Marketing

Mike Volpe on What Would Happen if You Shut Off Your Marketing

December 21, 2015

The problem with most marketing is that we do it just to do it. The bigger problem is that we constantly have to feed the beast. We’re always sinking money into it, and when we shut off the money faucet, the leads dry up.

I had a chance to speak with Mike Volpe, former CMO of HubSpot and current angel investor, at a panel discussion for OpenView Partner portfolio companies last month. We talked about, among other things, how to find top-notch talent and the importance of defining your own market.

I also asked him about the “best” kind of marketing, and what the new marketing landscape looked like. Mike said there’s really nothing new in marketing. Rather, we should just figure out how to use what we’ve got more effectively, and not waste money on things like advertising or “paying rent.” (More on that in a minute.)

He told us about a company he’s currently advising, and the changes they’ve made to their marketing program — like cutting marketing spend by 80%.

“They were spending a lot of money on all these advertising-related things,” said Mike. “The problem is that every single time you get traffic or a lead, you’re paying a toll for every single one of those.”

As you would expect, Mike is instead a big proponent of inbound marketing — free tools, a freemium pricing model, SEO, content marketing, and social media. “You do a bunch of work today and it pays dividends in the future,” he said. “It’s like building your own home. You don’t have to pay rent anymore, and you still have this awesome place where you can live.”
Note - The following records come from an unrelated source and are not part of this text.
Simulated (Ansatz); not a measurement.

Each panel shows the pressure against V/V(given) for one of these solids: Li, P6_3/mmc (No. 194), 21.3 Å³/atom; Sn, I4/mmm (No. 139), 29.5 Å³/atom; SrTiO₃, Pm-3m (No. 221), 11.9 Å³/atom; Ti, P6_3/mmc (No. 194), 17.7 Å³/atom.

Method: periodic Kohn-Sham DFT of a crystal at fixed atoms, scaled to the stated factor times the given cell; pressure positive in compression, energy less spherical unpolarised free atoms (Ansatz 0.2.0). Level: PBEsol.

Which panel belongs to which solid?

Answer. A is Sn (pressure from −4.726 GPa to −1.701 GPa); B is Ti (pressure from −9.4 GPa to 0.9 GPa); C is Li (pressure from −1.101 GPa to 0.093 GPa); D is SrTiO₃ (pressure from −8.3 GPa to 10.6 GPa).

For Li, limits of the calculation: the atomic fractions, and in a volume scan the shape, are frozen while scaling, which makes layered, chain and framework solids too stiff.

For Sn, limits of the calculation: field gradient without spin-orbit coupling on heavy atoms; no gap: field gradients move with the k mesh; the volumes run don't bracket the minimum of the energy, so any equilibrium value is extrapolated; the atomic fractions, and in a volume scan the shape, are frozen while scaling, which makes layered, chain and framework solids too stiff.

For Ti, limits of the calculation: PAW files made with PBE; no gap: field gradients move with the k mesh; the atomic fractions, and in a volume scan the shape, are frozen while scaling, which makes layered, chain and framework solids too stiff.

When Mike goes into any new company the first thing he asks is, “What would happen to your pipeline over the next three months if you cut your marketing spend by 100%?”

“If the answer is, ‘Holy shit, it would go into the toilet,’ then you’re not doing your marketing right.”

“All the stats that we showed at HubSpot said that if we cut all of our marketing, our new lead generation would only drop by about 30% over the next three to six months because in many cases content that was months and years old was still generating leads.”

As entrepreneurs, this is precisely what we need to figure out. How can we build something that will bring in business over the long haul, rather than a one time campaign like a billboard or TV commercial Because once the commercial stops or the billboard comes down, those leads disappear.

Instead, we must focus on building a framework that will bring in leads long after we stop. White papers, blog posts, how-to videos, and podcasts — most of your time, energy, and money should go toward building this evergreen content that lives on well after you’ve created it.

Advertising may bring in short term leads, but once you shut off the pipeline, everything will dry up immediately, which means you have to keep spending money to keep the pipeline full. Instead, put that same amount of money into content marketing and you’ll not only have a bigger pipeline after a few years, but you can scale back or try new tactics from time to time, without having a disastrous effect.

At the end of the day, good marketing is good marketing, and it’s going to be the same, regardless of the platform you choose, tactic you embrace, or buzzwords you throw around. Focus on the future, without spending a lot of money on things that won’t live on after the money stops.